I have been doing a thing on and off more or less because I can. It is exactly what the title says - I made a UDMF parser in the Godot engine that tugs a TEXTMAP lump out of a wad file and turns it into a data structure, and then builds a mesh from that.

Of course there's still a long way to go, but data parsing gives me some pleasing brain tinglies for some reason (a warning sign, perhaps). I'll probably play with texture importing soon - parsing a TEXTURES lump (see, it's gzdoom related after all) and compositing patches into final textures, which there are in fact facilities for in the engine, so that helps. Just PNG lumps to start with since there's some convenient functions to ingest raw PNG binary data into an image object, maybe for funsies I'll try to make one that parses actual doom-format textures at a later time. Or the map format too for that matter. But one step at a time.

Just one big monolithic and static mesh at the moment. For dynamic elements perhaps I would exclude potentially-dynamic sectors and render them with realtime procedural geometry instead. Also, I need to work out a way to properly subdivide non-contiguous bastard sectors as the triangulation routine I'm using only works with continuous, bounded polygons.

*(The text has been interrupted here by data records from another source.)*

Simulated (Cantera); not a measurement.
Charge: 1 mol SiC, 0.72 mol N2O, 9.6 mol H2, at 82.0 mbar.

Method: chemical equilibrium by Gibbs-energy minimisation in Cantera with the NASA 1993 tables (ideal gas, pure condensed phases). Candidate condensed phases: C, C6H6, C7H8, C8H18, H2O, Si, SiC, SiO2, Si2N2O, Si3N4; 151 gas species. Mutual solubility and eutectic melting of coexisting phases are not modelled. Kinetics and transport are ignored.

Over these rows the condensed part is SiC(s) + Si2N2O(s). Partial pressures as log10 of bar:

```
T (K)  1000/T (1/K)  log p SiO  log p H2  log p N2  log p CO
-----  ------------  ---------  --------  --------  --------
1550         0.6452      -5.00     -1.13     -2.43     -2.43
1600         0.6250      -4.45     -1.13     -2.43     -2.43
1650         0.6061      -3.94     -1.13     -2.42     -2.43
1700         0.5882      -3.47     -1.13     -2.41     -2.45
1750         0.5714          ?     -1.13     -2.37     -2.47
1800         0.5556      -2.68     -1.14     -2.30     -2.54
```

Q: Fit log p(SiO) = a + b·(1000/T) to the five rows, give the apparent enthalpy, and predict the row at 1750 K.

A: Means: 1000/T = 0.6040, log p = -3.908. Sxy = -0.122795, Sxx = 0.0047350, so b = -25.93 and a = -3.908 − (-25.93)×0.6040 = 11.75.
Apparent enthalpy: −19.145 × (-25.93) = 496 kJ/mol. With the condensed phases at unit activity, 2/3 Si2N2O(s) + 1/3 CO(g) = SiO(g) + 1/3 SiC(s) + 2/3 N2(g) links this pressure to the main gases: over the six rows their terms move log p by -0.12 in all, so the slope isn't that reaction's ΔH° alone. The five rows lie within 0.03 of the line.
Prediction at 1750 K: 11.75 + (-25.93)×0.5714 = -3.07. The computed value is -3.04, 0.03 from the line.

In this day and age, the amount of mesh data involved for even an immense level is laughably trivial. There is effectively no reason for me to go through the trouble of splitting up the mesh and culling parts of it unless, I dunno, overdraw or something becomes a major concern. Textures can just be crammed into a handful of texture arrays for the whole map and only take up a tiny number of drawcalls. Modern technology sure is amazing!
Anyway, I'll post on and off whenever I tinker with this and make some progress. We'll see what if anything it turns into.